Today, we are pleased to present a guest contribution written by Laurent Ferrara (Banque de France), Ignacio Hernando (Banco de España) and Daniela Marconi (Banca d’Italia), summarizing the introductory chapter of their book International Macroeconomics in the wake of the Global Financial Crisis. The views expressed here are those solely of the author and do not reflect those of their respective institutions.
A decade after the eruption of the Global Financial Crisis (GFC), the world economy has finally returned to a more sustained pace of expansion (see Fig. 1).
Yet major challenges still remain, as the engines of long-run growth have still not recouped their pre-crisis power. The subdued growth in productivity in advanced and emerging countries alike, the slow recovery in investment and the persistently low income elasticity of international trade are all casting a long shadow over growth in the medium and longer term, calling for a deeper investigation of their root causes and of the possible policy remedies. However, disentangling the cyclical factors from the structural ones, in order to engineer the most appropriate policy responses is proving to be a difficult task. The first section of this book aim to shed some light on the structural and cyclical factors at play behind the slowdown in the supply-side drivers of economic growth, by revisiting the debate on the secular stagnation hypothesis (P. Pagano and M. Sbracia); the slowdown in productivity growth in emerging market economies (E. Di Stefano and D. Marconi; I. Kataryniuk and J. M. Martinez-Martin) as well as the debate over rising income and wealth inequality, especially in advanced economies (R. Cristadoro).

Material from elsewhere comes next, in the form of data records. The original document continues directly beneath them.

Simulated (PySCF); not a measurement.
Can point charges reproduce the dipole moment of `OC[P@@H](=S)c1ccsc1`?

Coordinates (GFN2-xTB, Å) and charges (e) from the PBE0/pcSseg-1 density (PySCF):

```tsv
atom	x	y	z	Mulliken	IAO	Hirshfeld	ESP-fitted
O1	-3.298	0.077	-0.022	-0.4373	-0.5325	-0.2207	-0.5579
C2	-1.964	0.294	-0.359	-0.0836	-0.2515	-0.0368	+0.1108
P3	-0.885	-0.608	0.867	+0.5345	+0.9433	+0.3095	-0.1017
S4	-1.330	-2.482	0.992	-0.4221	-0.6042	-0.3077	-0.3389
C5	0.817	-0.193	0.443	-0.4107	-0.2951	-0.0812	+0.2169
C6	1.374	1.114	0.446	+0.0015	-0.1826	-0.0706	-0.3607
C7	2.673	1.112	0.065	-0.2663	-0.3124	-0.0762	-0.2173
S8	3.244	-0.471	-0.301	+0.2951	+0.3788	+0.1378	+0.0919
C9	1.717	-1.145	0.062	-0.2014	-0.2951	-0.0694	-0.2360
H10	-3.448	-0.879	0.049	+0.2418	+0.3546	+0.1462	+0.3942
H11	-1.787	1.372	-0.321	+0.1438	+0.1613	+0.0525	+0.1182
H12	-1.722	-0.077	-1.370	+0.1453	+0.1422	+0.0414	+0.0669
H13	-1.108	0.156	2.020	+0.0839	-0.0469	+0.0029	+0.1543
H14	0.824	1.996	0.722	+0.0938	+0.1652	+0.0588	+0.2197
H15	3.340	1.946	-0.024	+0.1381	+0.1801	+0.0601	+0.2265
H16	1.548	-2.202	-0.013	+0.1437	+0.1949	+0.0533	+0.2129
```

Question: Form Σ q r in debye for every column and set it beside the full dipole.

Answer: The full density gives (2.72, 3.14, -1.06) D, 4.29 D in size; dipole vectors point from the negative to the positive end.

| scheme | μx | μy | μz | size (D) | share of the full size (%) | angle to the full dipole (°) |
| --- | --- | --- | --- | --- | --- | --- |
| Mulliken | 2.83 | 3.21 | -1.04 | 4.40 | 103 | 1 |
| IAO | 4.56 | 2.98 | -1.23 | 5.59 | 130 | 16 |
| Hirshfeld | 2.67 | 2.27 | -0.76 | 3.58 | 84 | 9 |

The second section of this book is devoted to the analysis of the components of aggregate demand in the wake of the GFC. A. Borin, V. Di Nino, M. Mancini and M. Sbracia investigate the causes of the sluggish recovery in global trade volumes and the fall in the income elasticity of trade. They show that the income elasticity of trade is highly cyclical, rising above unity during periods of above-trend GDP expansion and falling back to around unity in the long-run. As a consequence, one would expect income elasticity to recover as economic activity, and especially investment, goes back to their long-run trend, returning towards one and only exceeding this value if GDP and investment growth remain persistently above trend. In the years preceding the GFC, above-trend growth in aggregate demand, and particularly in consumption in the United States, was fueled by the expansion of debt. However, excessive indebtedness eventually resulted in the sub-prime crisis which triggered the GFC (V. Grossman-Wirth and C. Marsilli). Alongside trade, and strictly connected to it, business fixed investment remained depressed worldwide, particularly in major advanced economies, for a prolonged period of time after the crisis, only showing initial signs of recovery in recent months (see Fig. 2 below). The analysis conducted by I. Buono and S. Formai shows that the GFC has brought about a structural change in the determinants of investment demand, with financial uncertainty affecting the speed of recovery in fixed capital formation to a greater extent than previously. Moreover, in some countries, most notably the peripheral European countries, business investment has become more sensitive to changes in borrowing costs in recent years.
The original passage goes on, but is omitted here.